Implementing the KotZen parser-combinator

Nick Lydon
6 min readJan 8, 2022

This is a follow-up post to the introduction to KotZen, a parser-combinator library. The project is on github and the docs are hosted on netlify if you want to browse the exported classes and functions. With this post I’ll show a breakdown of how it works from the bottom-up. If you’re really interested, I absolutely recommend that you buy Programming in Haskell by Graham Hutton, a very approachable book that was the basis for this library.

Simply put, a parser is a function that takes a string as input and returns a pair of values — the remaining unconsumed string, and a strongly-typed interpretation of the consumed input, e.g. a number, or boolean, or array: typealias Parser<T> = (String) -> Pair<String, T>. A parser that fails returns null for simplicity, however in the future it could be changed to return more information about how or where it failed.

Repeatedly creating substrings however doesn’t seem efficient, as they will produce more pressure on the garbage collector. As a result I’ve replaced String with a type that represents some “parseable” input:

/**
* Input to the parser
*/
interface Parseable {
/**
* Consumes input by a number of characters
*
@return The remaining input after consumption
*/
fun advance(steps: Int) : Parseable

/**
*
@return The number of characters that remain unparsed
*/
fun remaining() : Int

/**
*
@return The next character
*/
fun head() : Char

/**
*
@return Whether the end of the input has been reached
*/
fun isEmpty() = remaining() == 0

/**
*
@return The unparsed input
*/
fun unparsed() : String
}

/**
* A parser returns the remaining unparsed input and the typed result of parsing the input
*/
typealias ParserOutput<T> = Pair<Parseable, T>

/**
* A parser takes an input, which is parseable, and returns a typed output
*/
typealias Parser<T> = (Parseable) -> ParserOutput<T>?

This allows us to create a class that wraps the whole input string and moves a pointer to the current head of the unconsumed input:

/**
* Wraps a string with a pointer to the head of the remaining unparsed input
* to prevent repeatedly creating substrings
*/
data class StringParseable(private val string: String, private val index : Int = 0) : Parseable {
override fun advance(steps: Int): Parseable = StringParseable(string, index + steps)
override fun remaining(): Int = (string.length - index).coerceAtLeast(0)
override fun head(): Char = string[index]
override fun unparsed(): String = string.substring(index)
}

Next we create a helper that runs the parser on some input. If it succeeds it returns the typed-result. If unconsumed input remains, or the parser fails, it throws an exception:

/**
* Helper function to actually run the parser
*
@param input The string to be parsed
*
@return The typed result of parsing
*
@throws IllegalStateException When unparsed input remains, or cannot be parsed at all
*/
fun <T> Parser<T>.parse(input: String): T {
val output = this(StringParseable(input)) ?: error("Invalid input")

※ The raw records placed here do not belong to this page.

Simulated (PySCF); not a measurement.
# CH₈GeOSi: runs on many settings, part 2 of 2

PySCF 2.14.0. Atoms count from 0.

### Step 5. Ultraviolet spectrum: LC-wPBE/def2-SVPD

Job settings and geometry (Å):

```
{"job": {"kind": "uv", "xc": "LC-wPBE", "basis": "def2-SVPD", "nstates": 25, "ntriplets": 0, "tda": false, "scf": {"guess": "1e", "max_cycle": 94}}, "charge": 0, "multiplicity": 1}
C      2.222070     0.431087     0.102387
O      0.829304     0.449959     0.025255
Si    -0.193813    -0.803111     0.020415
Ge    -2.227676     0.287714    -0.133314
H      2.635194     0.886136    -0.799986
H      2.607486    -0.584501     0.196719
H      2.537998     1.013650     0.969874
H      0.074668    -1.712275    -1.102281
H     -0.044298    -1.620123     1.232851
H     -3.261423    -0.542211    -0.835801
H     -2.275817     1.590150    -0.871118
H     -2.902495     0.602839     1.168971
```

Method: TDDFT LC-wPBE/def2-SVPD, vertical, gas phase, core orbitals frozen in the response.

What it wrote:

if (!output.first.isEmpty()) error("Unconsumed input: " + output.first.unparsed())

return output.second
}

Note that this is a static “Extension Function” that extends the Parser type. These are similar to extension methods in C# and are used to implement much of KotZen.

Finally we can create our first real parser:

/**
* Parses a character successfully if the given predicate returns true
*
@param fn Predicate that must be satisfied
*/
fun sat(fn: (Char) -> Boolean) = { input: Parseable ->
if (input.isEmpty() || !fn(input.head())) null
else Pair(input.advance(1), input.head())
}

This parser succeeds if the character that’s the head of the input “satisfies” a given predicate function. For example:

sat { it == 'a' }.parse("a")

will return the character ‘a’,

sat { it == 'a' }.parse("b")

fails with the message Invalid input, and finally

sat { it == 'a' }.parse("ab")

fails with the message Unconsumed input: b.

Now we’ve got a real parser (no matter how basic!), we can start to define some combinators that allow us to create more complicated parsers. We’ll start with transforming parser output to a new value:

/**
* Maps a parser output to a new value
*
@param fn A function to transform the parser output
*/
fun <S, T> Parser<S>.map(fn: (S) -> T): Parser<T> = { input: Parseable ->
val output = this(input)
if (output == null) null
else Pair(output.first, fn(output.second))
}

Here’s an example converting the character ‘A’ to its numeric code (65):

sat { it == 'A' }.map { it.code }.parse("A")

Next we’ll go about chaining parsers together, after all it’s not massively useful only being able to parse a single character! We’ll define a combinator that transforms the result of a parser to return a new parser:

/**
* Flattens multiple parsers (called flatMap elsewhere)
*
@param fn Given the result of the current parser, return a new parser
*/
fun <T, S> Parser<T>.bind(fn: (T) -> Parser<S>) = { input: Parseable ->
val output = this(input)
if (output == null) null
else fn(output.second)(output.first)
}

This is similar to map, in that the transformation function given as an argument can return a new type (from T to S), but different in that it actually returns a parser of that type. Here’s an example of parsing the character ‘A’ and then the character ‘B’:

sat { it == 'A' }.bind { first ->
sat { it == 'B' }.map { second -> listOf(first, second) }
}
.parse("AB")

The result is a collection containing two elements: the characters ‘A’ and ‘B’.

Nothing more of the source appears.